My Talk

October 7, 2025

Changes from ACCU

My talk was the same one I gave at ACCU 2025 this year Changing /std:c++14 to /std:c++20: How hard could it be? but with some changes:

  1. I corrected myself with regard to incorrectly equating WinRT and C++/CX from this section of my ACCU talk. WinRT is not something that was a blocker for us at all. I meant to say C++/CX.
  2. Made my expression order slide much clearer. I made a mess of this slide in my ACCU talk and in fact it was called out during the Q&A at ACCU! So, I rewrote this slide and made sure to get my information straight.
  3. Cut out about 15 slides so that I could slow down more and take my time in explaining parts of the talk more.
  4. Emphasized more points which were pointed out by people I met at ACCU. e.g.
    • Emphasized that engineers don’t want to move to older standards. Staying on older C++ standards can harm your chances of hiring
    • If an Xbox first party game can release to another platform, then there is always a chance that any project will need to compile on multiple compilers. Start early.
  5. Gave little updates on what we have done since ACCU in terms of the “what I want to do in the future” section of my ACCU talk.

I feel that in general I was able to keep better time than when I gave my talk at ACCU. For one thing, I actually started my timer at the correct time, so blunders like this didn’t happen. At that point I had not been talking for 40 minutes… clearly.

Q&A

I finished my talk at around the 54 minutes mark which left 5/6 minutes for questions, which is bang on what I was aiming for. However, questions went on for 10 minutes. I really should have cut the questions off at the 60-minute mark, but I completely forgot to. Time management has been improved, but there is still room for improvement!

It was great to see Gabriel Dos Reis (of C++ modules fame) attending my talk and coming up to chat at the Q&A section. He also apologized for “all the pain” which I thought was quite funny :)

Aside from Gabriel there were some great questions in those 10 minutes of the Q&A. One guy, a student called Cam, chanced his arm and asked about plans around a new Conker game. Fair play to him for asking the question but this was a Sea of Thieves talk, so, the only answer he got was “No comment”. I also found it funny because of the fact that he is a student, so he probably wasn’t even born when Conker was first released! This type of thing always amazes me.

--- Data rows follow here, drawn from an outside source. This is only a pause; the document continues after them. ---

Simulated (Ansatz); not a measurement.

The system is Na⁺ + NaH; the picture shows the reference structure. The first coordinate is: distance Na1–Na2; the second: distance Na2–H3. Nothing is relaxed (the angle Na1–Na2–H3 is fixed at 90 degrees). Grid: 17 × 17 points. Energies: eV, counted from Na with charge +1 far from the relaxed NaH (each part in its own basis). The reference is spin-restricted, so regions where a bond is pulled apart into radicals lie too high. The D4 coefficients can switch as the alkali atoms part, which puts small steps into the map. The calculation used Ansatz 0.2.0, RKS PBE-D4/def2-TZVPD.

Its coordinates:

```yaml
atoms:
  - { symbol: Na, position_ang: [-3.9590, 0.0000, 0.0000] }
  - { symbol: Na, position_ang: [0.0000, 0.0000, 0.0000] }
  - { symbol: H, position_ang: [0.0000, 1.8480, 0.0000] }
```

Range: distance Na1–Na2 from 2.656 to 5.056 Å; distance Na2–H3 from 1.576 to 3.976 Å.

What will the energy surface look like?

Another great question was around refactoring. Paraphrased the question was, “Do you ever find people refactoring old code to make use of all the new features from C++20?”. My answer to this was “No, not really. Refactoring is something that we all want to do but often there is no time to do this. Absolutely for new code, but I would doubt it for old code just for the purpose of refactoring” Or at least that was the gist of the answer. Funnily enough, recently I have found myself doing some refactoring around code that I was adding to. And I did use some C++20 features for that refactoring (mostly designated initializers). So, I guess my corrected answer would now be, “If a refactor is needed, then yeah we would refactor and use the new features if it made sense. Probably still wouldn’t refactor for the sake of refactoring though”.